Watching the Sun Set on Amazon.com

There are financial blogs which pay people to make pretty pretty graphs without providing any real information, and then there are blog posts which have actual information.  You can either have pretty pretty graphs with no information or you have to read.

Years ago I said Amazon.com was entering its final stages and now others are finally agreeing with me.  Take a good look at Sears.  You remember Sears don’t you.  The company which invented the mail order catalog business or at least was the first to take it to a massive scale.  A company which continued to bring in pathetic excuses for management whizing their money away on things like The Sears Tower and Prodigy.  You know, the company which then went bankrupt at the catalog portion of their business while others thrived with mail order.

Sears is today where Amazon.com will be in less than five years.  Yes, it took Sears decades to devolve into a ghostly image of what it once was, but Amazon’s demise will happen at Internet speed.  It has not choice, it is only Internet.  Finally other analysts are starting to say the same thing.

That article does lack a bit of IT knowledge, but it has the major points correct.  It’s not that brick & mortar retailers finally got their software correct, though.  It has a lot more to do with the fact physical retailers can purchase complete and customizable eCommerce software packages from tiny companies like IBM and Oracle.  Then they just have to turn on those feature consumers want such as “free ship to store” so they can do the one thing Amazon.com can’t do on a bet.  Get the add-on sales due to impulse/convenience purchasing consumers do while at the store to pick up their order.  Oh come on, you’ve all done it.  You go into one place to pick something up then remember you need/want something else which this store happens to carry, OR you are at the counter with your item and see the check-out counter display.

Contrary to popular belief, Amazon.com isn’t Barnes & Noble’s problem.  Lack of foot traffic is Barnes & Noble’s problem.  Web wise bn.com has a pretty good presence.  The real problem is the lack of foot traffic in the stores.  Culturally, not that many people “spend the day at a book store” anymore.  I have said this many times and will say it again.  Barnes & Noble needs to get into the DVD by mail rental business allowing in-store exchanges just like Block Buster did.  Block Buster could not make it work for many reasons, the two biggest were management and one-trick-pony.  Barnes & Noble doesn’t need that portion of the business to be directly profitable.  It just needs to sell the people other things when they come into the store to exchange a movie on a rainy weekend.  After a couple of months/years, it will become habit for the customers to “think of going to Barnes & Noble.”  That thought doesn’t happen much any more.

I’m old enough to remember when AOL and Prodigy were busy mailing more floppies in a given year that their were people on the planet.  Heck floppy sales plummeted at the consumer level because people kept finding ways of removing the protection and formatting those floppy disks.  Not everyone who got the disks own a computer so they would bring them in for their co-workers.  Sigh, then AOL started sending CDs out and the magnetic media recycling frenzy ended.

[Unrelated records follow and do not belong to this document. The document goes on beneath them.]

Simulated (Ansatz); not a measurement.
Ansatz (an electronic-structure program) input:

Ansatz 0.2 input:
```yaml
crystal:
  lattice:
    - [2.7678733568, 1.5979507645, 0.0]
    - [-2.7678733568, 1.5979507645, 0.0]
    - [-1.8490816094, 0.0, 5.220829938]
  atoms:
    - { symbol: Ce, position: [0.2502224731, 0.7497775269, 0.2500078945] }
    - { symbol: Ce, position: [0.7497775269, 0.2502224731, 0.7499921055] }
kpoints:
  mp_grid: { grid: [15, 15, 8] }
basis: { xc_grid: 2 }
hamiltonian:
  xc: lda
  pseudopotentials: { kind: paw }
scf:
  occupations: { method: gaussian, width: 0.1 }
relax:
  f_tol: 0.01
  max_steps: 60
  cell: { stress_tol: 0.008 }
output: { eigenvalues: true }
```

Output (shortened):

How many of you know that at one point in time you could actually buy a house via the Sears catalog.  I remember hearing those stories as a kid.  You could actually order a house and every thing to assemble it (sans the tools) would show up at the shipping address.  Yes, some assembly was required and yes, they came with assembly instructions.  If memory serves me correctly it wasn’t just a pile of boards and singles but was a bit less than the trailer/modular homes you see today.  It was some level of prefab in between.

I don’t tell you the “order a house” story to prove just how close I am to the great check-out counter of life, but to educate you whipersnappers about just how large and pervasive Sears was at the time.  _Everybody_ knew Sears.  Most bought at least some things there.  Only people with computers and/or dumb phones know about Amazon.com or at least purchase from there.  Yes Virginia, there is still a large segment of American consumers who have neither a computer at home nor a dumb phone.  Some cannot afford them, but, most of that segment simply don’t want them.  As much as I hate Wal-mart I have to admit, even they have figured this out.  How do I know that?  Take a really good look at all of the ads they run for basic cell phones with big buttons and no texting/Internet capability.  That segment of consumers watches television but does not shop on-line nor do they stream movies.

One final note about Barnes & Noble here.  In order to get that most cherished of market segments to do the DVD rental by mail with in-store exchanges, they need to have terminals either in the rental area or in the coffee area where customers can browse the main movie selection and update their list.  Come on, you will sell them coffee and something to munch on while they are doing it.  They might even see someone reading a book and purchase one on their way out.

No people, Amazon.com has hit the rocking chair of their existence.  Unlike Sears, they won’t have lengthy “golden years.”  Not that many people have “golden years” which are golden.  We tend to look back at life in our 20s-30s as that time.